Albert Einstein would be pleased. The latest data from Mars support his famous relativity theory, rather than its latter-day challengers. New solar system measurements - the most precise ever made of the orbits of Earth and Mars - agree with Einstein's formulas for gravitational attraction among the planets, Ronald W. Hellings of the Jet Propulsion Laboratory (JPL) in Pasadena reported last week at a meeting of the American Physical Society. The analysis fails to show evidence of some subtle influences on planetary orbits predicted by two major alternative theories proposed in recent years.
Einstein theories, among other things, provided a refinement of classical equations describing gravitational force. They arose from his radical conception that gravity was formed as a result of the basic structure of space itself.
One theory, first advanced by the eminent British physicist P. A. M. Dirac, is that the speed of light and other apparently fundamental constants used in Einstein's calculations are not actually constant, but changing extremely slowly over billions of years. If that were true, it would require a fundamental change in Einstein's theory.
Other recent work has questioned relativity's first observational success: its prediction of the unusual orbit of the planet Mercury. Last year University of Arizona scientist Henry A. Hill suggested that Mercury's eccentric orbital path might be due to distortions in the shape of the sun rather than relativistic effects.
To check these theories, Dr. Helling analyzed radio signals transmitted from Mars by the Viking spacecraft, which the United States placed on the red planet's surface in 1976. This enabled JPL scientists to determine the distance from the Earth to Mars to within 10 meters over a six-year period. Helling says this ''unprecedented accuracy'' in solar system data ''has been responsible for a major breakthrough'' in accurately testing relativistic gravity.
Dr. Dirac proposed, among other things, that gravitational force may be slowly weakening.
Because the path of the planets is determined by their gravitational attraction to the sun and other planets, he suggested that sufficiently accurate measurements of their orbits ought to show the effect of even the minute changes. But the Earth-to-Mars distance measurements showed no such evidence, the JPL researcher reports.
Dr. Hill's challenge to Einstein's work was of a considerably different nature. It stemmed from his study of the natural vibrations at the sun's surface.
The pattern of the sun's quaking, when added to what is known about the sun's nature and structure, led him to conclude that the core of the sun must be rotating much faster than the surface.
Such rotation implies that the material in the sun would be concentrated more at the equator than at the poles. And this, in turn, would alter the sun's gravitational field enough to alter Mercury's orbit in such a way that the relativistic calculations of its path would be wrong.

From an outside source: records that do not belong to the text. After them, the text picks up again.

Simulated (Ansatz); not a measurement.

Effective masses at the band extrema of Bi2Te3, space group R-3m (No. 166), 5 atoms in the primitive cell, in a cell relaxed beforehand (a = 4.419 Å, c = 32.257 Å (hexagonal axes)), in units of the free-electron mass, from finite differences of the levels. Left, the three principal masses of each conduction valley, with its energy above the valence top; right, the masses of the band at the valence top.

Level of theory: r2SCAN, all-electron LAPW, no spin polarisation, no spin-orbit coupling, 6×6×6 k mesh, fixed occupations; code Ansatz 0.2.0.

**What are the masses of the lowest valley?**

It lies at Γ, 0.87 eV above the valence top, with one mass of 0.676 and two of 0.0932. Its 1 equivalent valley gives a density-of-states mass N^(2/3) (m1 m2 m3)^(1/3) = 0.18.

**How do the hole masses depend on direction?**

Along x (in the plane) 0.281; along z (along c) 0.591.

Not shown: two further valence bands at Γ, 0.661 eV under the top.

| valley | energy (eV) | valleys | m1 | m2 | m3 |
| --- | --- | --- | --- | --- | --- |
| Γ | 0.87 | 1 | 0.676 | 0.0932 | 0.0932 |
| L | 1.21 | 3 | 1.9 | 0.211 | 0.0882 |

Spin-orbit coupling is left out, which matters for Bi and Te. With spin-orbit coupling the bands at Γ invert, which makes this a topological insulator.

But if the sun is nonspherical to the extent suggested by Hill, it should also affect the orbits of Earth and Mars to a degree that would be evident in the JPL measurements.
Helling, however, reports no such evidence in the Viking data.
This new test of Einstein's relativity calculations verifies them to figures of more than six decimal places. Thus, after 78 years, his work continues virtually unchallenged as the best scientific explanation yet conceived for the basic nature of space and gravity.